Do You Really Understand Who Your Customer Is?Whenever I start a new client engagement, my initial questions always begin with the customer. Many clients will immediately refer me to their website, where the logos of the companies they work with are proudly presented for all to see. Although displays like this go a long way to establish credibility in the marketplace, they don’t answer the questions I’m asking. Because the reality is: customers aren’t companies. They aren’t even job titles. No, your customers are: Steve in Purchasing: the uptight guy who’s obsessed with looking for the cheapest rates, but loves ranting about the Vikings – and will always listen to your price vs. value conversation once he loosens up after ten minutes of football talk. Monica in Project Management: the uber-Type A single mother of two teenagers who fast tracks your proposals because they are airtight and awash in detail. Evan in Sales: the twenty-something who’s so completely swamped that he initially canceled every other meeting, but once you gave him a free pointer on how to deal with unruly customers, he’s been one of your best clients. The point is — your customers are real people. Whether they work for huge enterprises or small retail shops, the person who is going to decide to buy your product or service is an emotional being with problems to solve. And the only way you’re ever going to get their business is by connecting with the human behind the job title and building trust. Now, that’s great advice for the account executive working on the front line, but how can marketing support this reality? Here are three tips to make your marketing the most effective in achieving your sales goals:
- Be crystal clear on your customer’s pain points. I’ve seen several start-ups fail because they created a solution for a problem that didn’t really exist… but I’m guessing that’s not your issue. Instead, think about how working with you can bring both tangible solutions (e.g. I can reduce Steve’s printing costs by 10% this year AND give him next-day service) and underlying benefits (Monica will quickly elevate to “rock star status” in the eyes of her boss).

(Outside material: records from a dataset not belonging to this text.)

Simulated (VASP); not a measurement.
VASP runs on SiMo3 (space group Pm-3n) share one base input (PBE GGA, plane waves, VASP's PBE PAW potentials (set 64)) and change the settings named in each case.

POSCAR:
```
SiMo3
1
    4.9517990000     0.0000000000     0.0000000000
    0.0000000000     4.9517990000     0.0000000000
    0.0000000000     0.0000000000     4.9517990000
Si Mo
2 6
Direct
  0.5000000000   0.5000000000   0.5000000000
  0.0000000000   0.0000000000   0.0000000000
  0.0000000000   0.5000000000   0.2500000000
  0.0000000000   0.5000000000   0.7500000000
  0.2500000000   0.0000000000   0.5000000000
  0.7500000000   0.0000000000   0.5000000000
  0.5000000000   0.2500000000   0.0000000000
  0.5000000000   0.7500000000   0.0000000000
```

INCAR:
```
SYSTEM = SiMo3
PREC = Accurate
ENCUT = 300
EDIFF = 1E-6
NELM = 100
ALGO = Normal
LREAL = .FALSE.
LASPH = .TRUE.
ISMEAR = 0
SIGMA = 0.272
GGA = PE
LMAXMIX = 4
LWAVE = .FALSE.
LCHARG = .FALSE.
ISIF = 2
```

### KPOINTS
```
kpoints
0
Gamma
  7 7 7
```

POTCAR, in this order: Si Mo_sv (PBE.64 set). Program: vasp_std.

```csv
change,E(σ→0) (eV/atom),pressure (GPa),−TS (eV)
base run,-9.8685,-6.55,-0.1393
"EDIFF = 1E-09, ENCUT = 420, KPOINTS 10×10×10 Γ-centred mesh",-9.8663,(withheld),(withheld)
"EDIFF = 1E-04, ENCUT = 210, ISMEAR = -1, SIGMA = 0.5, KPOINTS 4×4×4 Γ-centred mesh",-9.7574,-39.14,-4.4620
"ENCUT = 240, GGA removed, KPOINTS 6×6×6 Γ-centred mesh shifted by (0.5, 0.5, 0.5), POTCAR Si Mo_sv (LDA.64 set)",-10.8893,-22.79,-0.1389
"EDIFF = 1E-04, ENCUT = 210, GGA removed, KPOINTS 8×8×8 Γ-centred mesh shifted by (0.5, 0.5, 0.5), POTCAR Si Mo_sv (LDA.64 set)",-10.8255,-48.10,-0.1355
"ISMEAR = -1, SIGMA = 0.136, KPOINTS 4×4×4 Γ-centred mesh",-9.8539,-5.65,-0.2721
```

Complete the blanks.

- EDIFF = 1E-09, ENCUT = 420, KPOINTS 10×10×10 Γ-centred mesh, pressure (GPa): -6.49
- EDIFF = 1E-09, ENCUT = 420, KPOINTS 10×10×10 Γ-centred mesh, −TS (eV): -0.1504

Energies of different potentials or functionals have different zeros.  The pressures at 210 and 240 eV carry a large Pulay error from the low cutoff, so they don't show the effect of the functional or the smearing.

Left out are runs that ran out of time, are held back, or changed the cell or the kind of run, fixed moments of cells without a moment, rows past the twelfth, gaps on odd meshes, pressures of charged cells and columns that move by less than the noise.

- Be crystal clear on your value proposition. You need to succinctly articulate the magic you bring to solve your customers’ problems. If your value proposition is too vague or too technical, you’re starting off on the wrong foot. For example, at Customers 1st Marketing, we help you delight your customers and find new ones. You don’t need to get into the “how” in your value proposition – just communicate what you can do for them.
- Create flexible marketing materials. One of the worst practices I’ve seen is creating an iron-clad proposal deck that takes 30 minutes to run through, and your sales reps are expected to use it everywhere. Don’t get me wrong – you need to explain your value proposition in your marketing materials, but a great pitch deck should be tailored to start a conversation, not end the meeting. The key is demonstrating how the things you do can solve the specific problems your prospect is facing, which are impossible to learn about unless you stop talking … and start listening.